But if the church focuses merely on caring for hurting people, how does that separate us from any other “support group” or what have you? If the church is mending marriages, healing financial woes, helping people get over addictions, etc., then it seems to me that the church tends to blend in to society and all the other self-help type stuff.
In addition, if/when the church is presented as a/the way to help people with their problems, what happens when people don’t get helped, and/or feel like things should have changed in their lives but didn’t? I.e. “I joined the church but my wife still left me”. I had a friend in high school who essentially did that.
I think you would be quick to agree (but maybe not!) that Scripture simply doesn’t speak to most of the problems people have today, despite the attempts of counselors, pastors, etc. The Bible doesn’t really tell us how to get out of credit card debt, or what to do if your kid is strong-willed, or how to tell what your spouse’s love language is (The Five Love Languages is an awesome book though!). These weren’t issues that even existed back then, let alone were they issues that the biblical writers felt the need to address.
Beyond all this, it seems to me that MANY people are leaving Christianity because they aren’t grounded (read: educated) in the origins and defense of their faith. It’s so bad that many Christians see something like the Zeitgeist movie or The God Who Wasn’t There and think they actually make good points. Books critical of Christianity lately are best-sellers (hey Shawn, yes, this is a plug for our apologetics class 🙂 ).
So if we as Christians focus on helping people have better lives, but we aren’t answering the challenges that are out there, why would people even bother turning to Christian churches when they can get the same help somewhere else w/o the “baggage” of listening to stuff they think is wrong? Also, there is the issue that people can and do make their lives better w/o Christianity, and many people that do have Christianity do NOT have better lives (as you’ve noted).
So if the church becomes all about helping people, it seems that we lose our uniqueness and become simply another self-help option, and a lower-priority one at that since it brings other conditions and aspects that are seemingly undesirable.
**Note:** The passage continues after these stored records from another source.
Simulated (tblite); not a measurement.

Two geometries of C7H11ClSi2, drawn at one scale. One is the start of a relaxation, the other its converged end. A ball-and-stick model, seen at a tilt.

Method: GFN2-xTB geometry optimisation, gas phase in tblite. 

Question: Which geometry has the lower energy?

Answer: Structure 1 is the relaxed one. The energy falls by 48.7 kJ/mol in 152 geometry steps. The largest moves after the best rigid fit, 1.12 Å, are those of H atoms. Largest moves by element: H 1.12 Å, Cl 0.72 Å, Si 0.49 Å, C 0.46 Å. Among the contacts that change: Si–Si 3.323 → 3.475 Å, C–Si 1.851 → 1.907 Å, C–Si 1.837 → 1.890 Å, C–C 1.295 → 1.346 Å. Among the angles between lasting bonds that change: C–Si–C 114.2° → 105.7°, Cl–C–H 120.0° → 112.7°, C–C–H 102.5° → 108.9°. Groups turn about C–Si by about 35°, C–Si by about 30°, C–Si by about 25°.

Yet OTOH, we obviously can’t ignore people and their problems. We do need to help them. So what do you think? How do you solve this conflict and keep from swinging too far one way or the other (if you think we even need to try)?
Jeremy Myers says
Tom,
I like your new blog! Keep those posts coming!
freegraceguy says
I am standing up applauding right now, Jeremy. I feel I connected with your heart in this even though we’ve never met in person. I remember a guy in Bible college told me, People don’t care how much you know, until they know how much you care. God bless you my friend.
Jeremy Myers says
Rachel,
I made a post today about the Purpose of the church, partly in respose to your question above, but also because it has been a “rough draft” for a while, and I decided to publish it when you asked the question.
As stated in that post, I think the purpose of the church is to glorify God.
I know that is “roll-your-eyes” generic, and almost a cop-out answer, but it is what I believe.
This doesn’t come close to answering your question about needs-based church versus discipleship church.
My basic thinking right now is that both are necessary. I think that true and deep discipleship is not happening in a church unless the needs of the congregation and the community are being met, and I think that one of the best ways to disciple believers is to get them serving in the community along side each other.
Somewhere along the way, we have come to equate “discipleship” with “gaining Bible knowledge.” I don’t think this can be defended from Scripture.
We need both strong biblical instruction, and practical, need-meeting service. There are a few churches doing this around the country, but I only read about them in books, and on blogs, and have never actually visited one or seen how it works. But I have a vision for one, and hope to see it emerge into reality some day.